Chemical-infused watermelons explode in China
BEIJING Watermelons have been bursting by the score in eastern China after farmers gave them overdoses of growth chemicals during wet weather, creating what state media called fields of "land mines."
About 20 farmers around Danyang city in Jiangsu province were affected, losing up to 115 acres of melon, China Central Television said in an investigative report.
Prices over the past year prompted many farmers to jump into the watermelon market. All of those with exploding melons apparently were first-time users of the growth accelerator forchlorfenuron, though it has been widely available for some time, CCTV said.
Chinese regulations don't forbid the drug, and it is allowed in the U.S. on kiwi fruit and grapes. But the report underscores how farmers in China are abusing both legal and illegal chemicals, with many farms misusing pesticides and fertilizers.
Wang Liangju, a professor with College of Horticulture at Nanjing Agricultural University who has been to Danyang since the problems began to occur, said that forchlorfenuron is safe and effective when used properly.
He told The Associated Press that the drug had been used too late into the season, and that recent heavy rain also raised the risk of the fruit cracking open. But he said the variety of melon also played a role.
"If it had been used on very young fruit, it wouldn't be a problem," Wang said. "Another reason is that the melon they were planting is a thin-rind variety and these kind are actually nicknamed the 'exploding melon' because they tend to split."
Farmer Liu Mingsuo ended up with eight acres of ruined fruit and told CCTV that seeing his crop splitting open was like a knife cutting his heart.
"On May 7, I came out and counted 80 (burst watermelons) but by the afternoon it was 100," Liu said. "Two days later I didn't bother to count anymore."

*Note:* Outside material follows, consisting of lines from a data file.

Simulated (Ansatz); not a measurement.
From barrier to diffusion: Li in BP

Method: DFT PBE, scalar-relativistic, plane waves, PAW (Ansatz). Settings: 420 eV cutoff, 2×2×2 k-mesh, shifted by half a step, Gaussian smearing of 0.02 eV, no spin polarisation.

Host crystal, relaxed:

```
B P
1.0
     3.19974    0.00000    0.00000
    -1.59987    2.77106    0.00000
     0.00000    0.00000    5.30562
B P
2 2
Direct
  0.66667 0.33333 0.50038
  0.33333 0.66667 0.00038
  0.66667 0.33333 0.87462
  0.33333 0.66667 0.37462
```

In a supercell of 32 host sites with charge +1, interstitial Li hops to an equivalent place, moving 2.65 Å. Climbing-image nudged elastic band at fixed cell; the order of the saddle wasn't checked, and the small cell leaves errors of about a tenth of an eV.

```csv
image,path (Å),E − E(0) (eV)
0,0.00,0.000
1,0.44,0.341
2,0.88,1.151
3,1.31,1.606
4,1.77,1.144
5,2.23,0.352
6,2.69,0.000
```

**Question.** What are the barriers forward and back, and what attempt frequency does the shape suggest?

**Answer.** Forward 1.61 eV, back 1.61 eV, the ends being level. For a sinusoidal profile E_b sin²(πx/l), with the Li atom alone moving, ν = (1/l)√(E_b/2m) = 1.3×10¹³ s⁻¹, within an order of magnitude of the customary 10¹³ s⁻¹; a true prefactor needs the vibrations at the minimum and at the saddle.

Intact watermelons were being sold at a wholesale market in nearby Shanghai, the report said, but even those ones showed telltale signs of forchlorfenuron use: fibrous, misshapen fruit with mostly white instead of black seeds.
In March last year, Chinese authorities found that "yard-long" beans from the southern city of Sanya had been treated with the banned pesticide isocarbophos. The tainted beans turned up in several provinces, and the central city of Wuhan announced it destroyed 3.5 tons of the vegetable.
The government also has voiced alarm over the widespread overuse of food additives like dyes and sweeteners that retailers hope will make food more attractive and boost sales.
Though Chinese media remain under strict government control, domestic coverage of food safety scandals has become more aggressive in recent months, an apparent sign that the government has realized it needs help policing the troubled food industry.
The CCTV report on watermelons quoted Feng Shuangqing, a professor at the China Agricultural University, as saying the problem showed that China needs to clarify its farm chemical standards and supervision to protect consumer health.
The broadcaster described the watermelons as "land mines" and said they were exploding by the acre in the Danyang area.
Many of farmers resorted to chopping up the fruit and feeding it to fish and pigs, the report said.